JuliaLang / julia

The Julia Programming Language
https://julialang.org/
MIT License
45.59k stars 5.48k forks source link

should `in` use `isequal` to test for containment? #9381

Closed StefanKarpinski closed 6 years ago

StefanKarpinski commented 9 years ago

This is how Dicts work, so there's a case to me made. Came up in this discussion:

https://groups.google.com/forum/#!topic/julia-users/XZDm57yHc5M

Motivating examples:

julia> NaN in [1,1.5,2,NaN]
false

julia> NaN in Set([1,1.5,2,NaN])
true

julia> NaN in keys(Dict(1=>"one", 1.5=>"one and a half", 2=>"two", NaN=>"not a number"))
true

It seems like in for arrays is the one that's out of line here.

jakebolewski commented 9 years ago

Wouldn't this necessitate two versions of Dicts / Sets, one using isequal and the other using egal for containment? I would find this behavior to be very confusing. For example is Set([1,1.0]) a single element set?

Edit. I see we already have this behavior.

JeffBezanson commented 9 years ago

This is another case that can be justified on the basis that the IEEE standard specifies the behavior of ==, but not of in. In other words, the standard doesn't say an in function must use IEEE == to compare elements. Arguably the IEEE NaN behavior should be used as rarely as possible. The case of -0.0 is trickier; 0 in A not finding a -0.0 could be a problem.

StefanKarpinski commented 9 years ago

@jakebolewski, Set([1,1.0]) is already a one-element set:

julia> Set([1,1.0])
Set([1.0])

This is a pretty straightforward consequence of using Dict as the foundation for Set. If we wanted the egal behavior, we would need an ObjectIdSet type to correspond to ObjectIdDict.

StefanKarpinski commented 9 years ago

The case of -0.0 is trickier; 0 in A not finding a -0.0 could be a problem.

This kind of sucks, but I think we have to live with it – it's either that or introduce yet another kind of equality, which we can do over my cold, dead body.

JeffBezanson commented 9 years ago

We definitely don't need another kind of equality. I think we will opt to keep you alive instead.

StefanKarpinski commented 9 years ago

I'm relieved.

StefanKarpinski commented 9 years ago

The other option would be to make -0.0 and 0.0 the same for isequal and hashing, but that seems bad too.

StefanKarpinski commented 9 years ago

Oh, we can't make isequal(-0.0, 0.0) since that would mean that -0.0 wouldn't sort before 0.0.

nalimilan commented 9 years ago

Is it really required that isless be consistent with isequal? Anyway with several concepts of equality, you already need to look at the docs to check what it's behavior is.

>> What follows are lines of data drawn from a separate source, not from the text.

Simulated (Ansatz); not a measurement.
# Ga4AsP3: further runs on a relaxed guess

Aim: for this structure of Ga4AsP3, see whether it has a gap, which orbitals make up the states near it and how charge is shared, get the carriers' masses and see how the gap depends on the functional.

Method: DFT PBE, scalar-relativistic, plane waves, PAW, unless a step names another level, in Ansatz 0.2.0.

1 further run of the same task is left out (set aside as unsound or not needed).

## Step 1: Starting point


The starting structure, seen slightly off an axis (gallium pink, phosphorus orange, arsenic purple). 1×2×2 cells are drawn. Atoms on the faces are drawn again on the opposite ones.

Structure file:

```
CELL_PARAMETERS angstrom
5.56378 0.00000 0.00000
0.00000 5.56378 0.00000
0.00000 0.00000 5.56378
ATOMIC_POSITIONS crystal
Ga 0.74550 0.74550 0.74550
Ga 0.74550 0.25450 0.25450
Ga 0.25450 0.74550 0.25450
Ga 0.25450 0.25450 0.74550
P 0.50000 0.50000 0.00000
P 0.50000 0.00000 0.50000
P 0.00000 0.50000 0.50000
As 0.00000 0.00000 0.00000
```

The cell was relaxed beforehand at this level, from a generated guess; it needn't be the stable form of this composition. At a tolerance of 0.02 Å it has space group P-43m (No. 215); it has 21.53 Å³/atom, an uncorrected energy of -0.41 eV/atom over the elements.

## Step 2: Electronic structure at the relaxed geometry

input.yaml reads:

As a data point, MATLAB's isequal and ismember consider -0.0 and 0.0 as equal. R doesn't have isequal, but its identical function allows for either behavior via an argument, and its %in% function considers them as equal. Python's in does the same. So it doesn't look like distinguishing negative and positive zero is a compelling use-case: it's fine if it's only supported in special dict/set types. On the contrary, distinguishing them by default has the potential of introducing very subtle bugs for the 99% of users (source: classified survey) who didn't even think zero is not always zero.

StefanKarpinski commented 9 years ago

Is it really required that isless be consistent with isequal?

It's not strictly necessary, but I think anything else would be kind of a disaster, imo.

JeffBezanson commented 9 years ago

Interesting data point:

In [19]: np.nan == np.nan
Out[19]: False

In [20]: np.nan in [np.nan]
Out[20]: True

In [21]: -0.0
Out[21]: -0.0

In [22]: 0.0 in [-0.0]
Out[22]: True

I'm not sure how python's in is handling equality here.

nalimilan commented 9 years ago

It's not strictly necessary, but I think anything else would be kind of a disaster, imo.

I'm not so sure. -0.0 and 0.0 are sorted next to one another, so considering them as equal does not go against the ordering, it just loses a small bit of information. (I guess there is theory to express that more generally.) In what cases would that be an issue?

simonbyrne commented 9 years ago

One thing worth considering is making isless match the IEEE totalOrder predicate: the main difference is that NaNs with different bit-patterns are distinct, and negatively-signed NaNs precede -Inf: in a certain sense, this is the ordering corresponding to ===.

This could be done via

function totalorder(x::Float64,y::Float64)
    xi = reinterpret(Int64,x)
    yi = reinterpret(Int64,y)
    (xi < yi) $ ((xi < 0) & (yi < 0))
end

(which also seems to be faster than our current isless).

StefanKarpinski commented 9 years ago

That sort order has always struck me as weird and useless – why would I want some NaNs to come at the beginning and some at the end? If we started doing this, I feel like we'd almost need to start printing NaNs with a sign, which would also be strange. The only advantage I can see to the IEEE ordering is that you can implement it efficiently with integer comparisons.

JeffBezanson commented 9 years ago

you can implement it efficiently with integer comparisons.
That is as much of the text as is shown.